Here's an unexpected one: K.I.S. connects the front and back wheels in a way that doesn't normally exist. On regular bikes, the wheels are independent, but K.I.S. establishes a connection between the two. In talking to the other journalists there, some felt this more than others, but Fabien Barel described it by saying that in a turn where you're experiencing oversteer, as you work to correct it, the connection between the front and rear wheel encourages a faster and more natural return to neutral. He also feels like the system allows you to use your feet to steer more than normal, a bit like skiing, because you can impart more impact on steering from the back wheel. That part I can't confirm, because in my three days riding the K.I.S.-equipped Spectral, I was usually focusing on navigating more than nailing turns at my top speed, however I did feel a bit of the front-rear correction in some of the loose turns we encountered.
K.I.S. is not actually the only stabilizer out there - they exist on urban and kids' bikes, however those ones use a single spring and become progressively harder to turn through their range of motion. They are not performance-based solutions, they're simply there to keep the bars straight. Mountain bikers don't want that, and that's not what K.I.S. is all about.
There is even a benefit to the system while climbing. Slacker head angles make our front ends more susceptible to wheel flop, which we're willing to put up with because that slack head angle makes for more confidence and stability when we head back down. However, there is a physical price to pay every time you have to correct a floppy front wheel - you have to accelerate to regain control and then put it back into place. With a bit more stability, that wheel is less likely to flop. K.I.S. cannot, however, make it easier to get your monster wheelbase around a tight corner - that's still on you.
Riding the Canyon Spectral K.I.S.
Theory and diagrams are all well and good, but this was something we would have to feel for ourselves, and after two and a half years off from media camps, it was nice to go and ride trails somewhere else for a change with old friends and new ones. We stayed in a charming small town called Peillon, about 20 kms NE of Nice, France, close to Peille, where riders with names like Barel, Vouilloz, Vergier, Bruni, and Barelli all learned to ride. Thousands of kilometers of trails trace the valleys and mountain passes, and there is a wide variety of terrain, from rugged limestone cliffs to forests of chestnut and pine. The smell of sage, rosemary, and thyme is prevalent, and while the area sees 300 days of sun per year, we were the beneficiaries of some rain about three days earlier, so the dirt was about perfect.
We were in a large group and there's always the need to get the photos done before time runs out, so the morning ride had a bit of a stop-and-go element to it, which made it a bit tough to get into a rhythm. Having just flown in the day before, my body wasn't yet adjusted to the clock, so add that to the list of variables: new trails and dirt, foreign bike, and a newfangled steering doohickey to try to sort out. We were asked to start with our K.I.S. systems in the middle mode - this allowed us to feel it at work without it being overwhelming. After about an hour of riding, we started to play around with it a little bit - I pulled mine almost all the way to max to get a bracketed sensation. Some of the early trails were bench cut and had a bit of exposure, but I eventually settled into the bike a bit and was able to focus more on what I was feeling rather than just keeping the wheels between the lines.
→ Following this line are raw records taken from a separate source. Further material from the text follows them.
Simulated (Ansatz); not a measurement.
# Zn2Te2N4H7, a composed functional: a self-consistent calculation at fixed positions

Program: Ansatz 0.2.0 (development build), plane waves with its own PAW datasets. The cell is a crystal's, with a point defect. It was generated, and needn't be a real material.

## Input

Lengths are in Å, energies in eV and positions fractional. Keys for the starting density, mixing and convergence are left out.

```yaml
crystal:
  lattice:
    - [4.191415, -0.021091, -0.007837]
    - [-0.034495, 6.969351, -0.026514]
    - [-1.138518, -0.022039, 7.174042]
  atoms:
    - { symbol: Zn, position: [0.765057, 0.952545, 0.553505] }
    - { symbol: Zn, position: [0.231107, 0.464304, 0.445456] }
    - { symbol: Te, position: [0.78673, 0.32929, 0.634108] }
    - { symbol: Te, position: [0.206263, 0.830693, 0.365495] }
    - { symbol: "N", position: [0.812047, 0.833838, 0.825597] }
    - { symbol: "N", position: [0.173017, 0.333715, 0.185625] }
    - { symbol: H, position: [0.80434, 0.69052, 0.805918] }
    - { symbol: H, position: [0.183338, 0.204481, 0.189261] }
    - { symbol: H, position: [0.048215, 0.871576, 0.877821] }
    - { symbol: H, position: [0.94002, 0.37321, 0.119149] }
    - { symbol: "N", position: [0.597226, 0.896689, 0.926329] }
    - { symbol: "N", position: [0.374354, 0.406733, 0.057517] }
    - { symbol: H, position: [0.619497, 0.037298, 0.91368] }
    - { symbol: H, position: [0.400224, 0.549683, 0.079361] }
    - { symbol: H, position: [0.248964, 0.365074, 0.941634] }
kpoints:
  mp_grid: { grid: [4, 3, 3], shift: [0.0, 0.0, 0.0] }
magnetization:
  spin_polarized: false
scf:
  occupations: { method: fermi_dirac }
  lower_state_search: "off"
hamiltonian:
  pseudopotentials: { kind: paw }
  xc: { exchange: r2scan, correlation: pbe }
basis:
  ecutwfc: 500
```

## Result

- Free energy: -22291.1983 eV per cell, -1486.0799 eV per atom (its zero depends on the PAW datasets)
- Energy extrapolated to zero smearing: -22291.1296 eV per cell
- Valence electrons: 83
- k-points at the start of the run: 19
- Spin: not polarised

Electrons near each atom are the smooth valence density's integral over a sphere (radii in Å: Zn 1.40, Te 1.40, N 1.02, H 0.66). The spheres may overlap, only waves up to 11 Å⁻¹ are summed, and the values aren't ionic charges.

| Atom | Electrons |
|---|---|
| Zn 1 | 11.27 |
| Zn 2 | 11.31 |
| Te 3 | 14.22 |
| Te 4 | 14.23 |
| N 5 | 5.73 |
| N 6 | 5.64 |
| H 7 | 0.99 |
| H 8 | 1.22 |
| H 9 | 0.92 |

Several trails had ruts formed by the rain from a few days earlier and this is where I started to notice the stability of the system making it easier to keep the wheel where I wanted - in the middle of the rut - rather than having it skip off the walls and try to climb up one of the edges. We also encountered some technical rock gardens with blind risers and up-and-overs that were a lot of fun, especially as we all got more comfortable on the bikes, and here again I found K.I.S. was giving me a bit of added confidence in spots where a misplaced front wheel could have led to trouble. At this point I had been riding with it at almost max tension and I was struck by the fact that in general, there wasn't much of a learning curve - at least on most terrain - and that it felt natural. It was possible to perceive the difference in feel, but it wasn't as foreign as I had suspected. In no way did I feel like my steering inputs were being hindered, it was more like everything was more deliberate. It wasn't drastic, though - this wasn't like a two-wheeled epiphany. However, when I released the tension and rode for a while with K.I.S. off, I realized I didn't like it as much, so I turned it back on after 10 minutes, and that was as telling for me as anything else.
Day Two - Learning More About K.I.S.
The official part of the media camp only called for one day of riding, but several of us stuck around for a few more days (and a few of us even made the trip up to visit Canyon in Koblenz - more about that in another article). After shuttling for all of day one, day two was a mix of shuttling and pedaling. And it gave us a better chance to spend some more time with K.I.S. I had two main revelations from day two. The first is that, due to the fact that we climbed for about an hour and almost 1,000 meters after lunch, I got a better sense of how the system feels on steep and technical climbs. And the second finding was the one weak spot - for me - in my limited time with K.I.S.
Climbing first, and right after lunch in the valley, we left the shuttle rig behind and pointed the bikes up on a rocky trail that switchbacked and snaked its way up for 3-400 meters before tapering off. Number one, don't order a Croque Monsieur before a big climb. My gut is pretty hardy, but the béchamel sauce in the middle was cold because it wasn't heated up properly, and - cry me a river, I know - that made for some slow chewing. Anyway, up we went and it was steep and hard, but I did notice that having a front end that didn't tend to wander allowed me to focus on trying to spin circles and suffer with some degree of poise. Chalk one up for K.I.S. as it seems like it does indeed climb well.
Now, number two. We were in France, and we all know that the French excel at the nose pick. Thankfully we didn't encounter as many of the nasty, tight switchbacks the area is known for as I thought we would, but they did pop up on day two. I am no master when it comes to plunking the front wheel into the apex and lifting the back wheel into a graceful, rotating arc (at least not when it calls for more than 40 degrees), however many of the switchbacks we encountered should have been manageable with my 'pick a wide line, cut it tight, and let it ride' technique. In reality, I bungled four or five of them so badly I gave up positions to other riders like I was a newbie. Without further evidence to prove me otherwise (and while also acknowledging my lame switchback technique), I blame K.I.S. for throwing off my timing. It's likely I would have adjusted, but it was the one scenario where the different steering feel seemed to mess with me.
It's easy to look at something new and different and proclaim that it's more about the marketing than meaningful advancement. Mountain bikes are complex editions of the simple bicycle, and we're right to reserve judgment until something new earns its stripes. K.I.S. is not revolutionary, however in the short time I spent riding it, the pros far outweighed the cons and the telling moment for me was that when I had the chance to disable it, I decided instead that I preferred to keep it activated. If it was complicated, heavy, expensive, or required maintenance, it would be a lot easier to dismiss it as unnecessary, or perhaps superfluous. However it is none of those things, and because it adds something to the riding experience, whether that's confidence or performance or both, I think there is a future for K.I.S. It is honestly difficult to look into the future to predict how successful it will be, and I think Canyon shares that view, however I can say now that if given the choice between a bike that had it or one that didn't, I would elect to Keep It Stable.